The new Form 1023-EZ, Streamlined Application for Recognition of Exemption Under Section 501(c)(3) of the Internal Revenue Code, is three pages long. The standard Form 1023, Application for Recognition of Exemption Under Section 501(c)(3) of the Internal Revenue Code, is a robust 26 pages.
“This is a common-sense approach that will help reduce lengthy processing delays for small tax-exempt groups and, ultimately, larger organizations as well,” IRS Commissioner John Koskinen said in a written statement. “The change cuts paperwork for these charitable groups and speeds application processing so they can focus on their important work.”
According to the IRS, most small organizations, including as many as 70 percent of all applicants, qualify to use the new streamlined form. Most groups with gross receipts of $50,000 or less and assets of $250,000 or less are eligible.
“Previously, all of these groups went through the same lengthy application process – regardless of size,” Koskinen said. “It didn’t matter if you were a small soccer or gardening club or a major research organization. This process created needlessly long delays for groups, which didn’t help the groups, the taxpaying public, or the IRS.”
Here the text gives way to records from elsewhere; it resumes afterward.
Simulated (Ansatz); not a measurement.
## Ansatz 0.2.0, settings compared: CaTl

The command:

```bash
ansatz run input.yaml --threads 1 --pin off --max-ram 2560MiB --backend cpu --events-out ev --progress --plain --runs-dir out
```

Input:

The new form will enable the tax agency to shorten the approval process for smaller groups, which the IRS said will free up resources to review applications from larger, more complex organizations while reducing the application backlog. The IRS currently has more than 60,000 501(c)(3) applications in its backlog, with many of them pending for nine months. There are more than 1 million 501(c)(3) organizations recognized by the IRS.
The IRS refined the 1023-EZ proposal, including revising the $50,000 gross receipts threshold down from an earlier figure of $200,000, following feedback it received this past spring from the tax community and those working with charitable groups. The IRS had released a draft of the new form in late April.
“We believe that many small organizations will be able to complete this form without creating major compliance risks,” Koskinen said. “Rather than using large amounts of IRS resources up front reviewing complex applications during a lengthy process, we believe the streamlined form will allow us to devote more compliance activity on the back end to ensure groups are actually doing the charitable work they apply to do.”
The new EZ form must be filed online, and the instructions include an eligibility checklist that organizations must complete before filing the form.
Form 1023-EZ must be filed using Pay.gov, and a $400 user fee is due at the time the form is submitted. Further details on the new Form 1023-EZ application process can be found in Revenue Procedure 2014-40.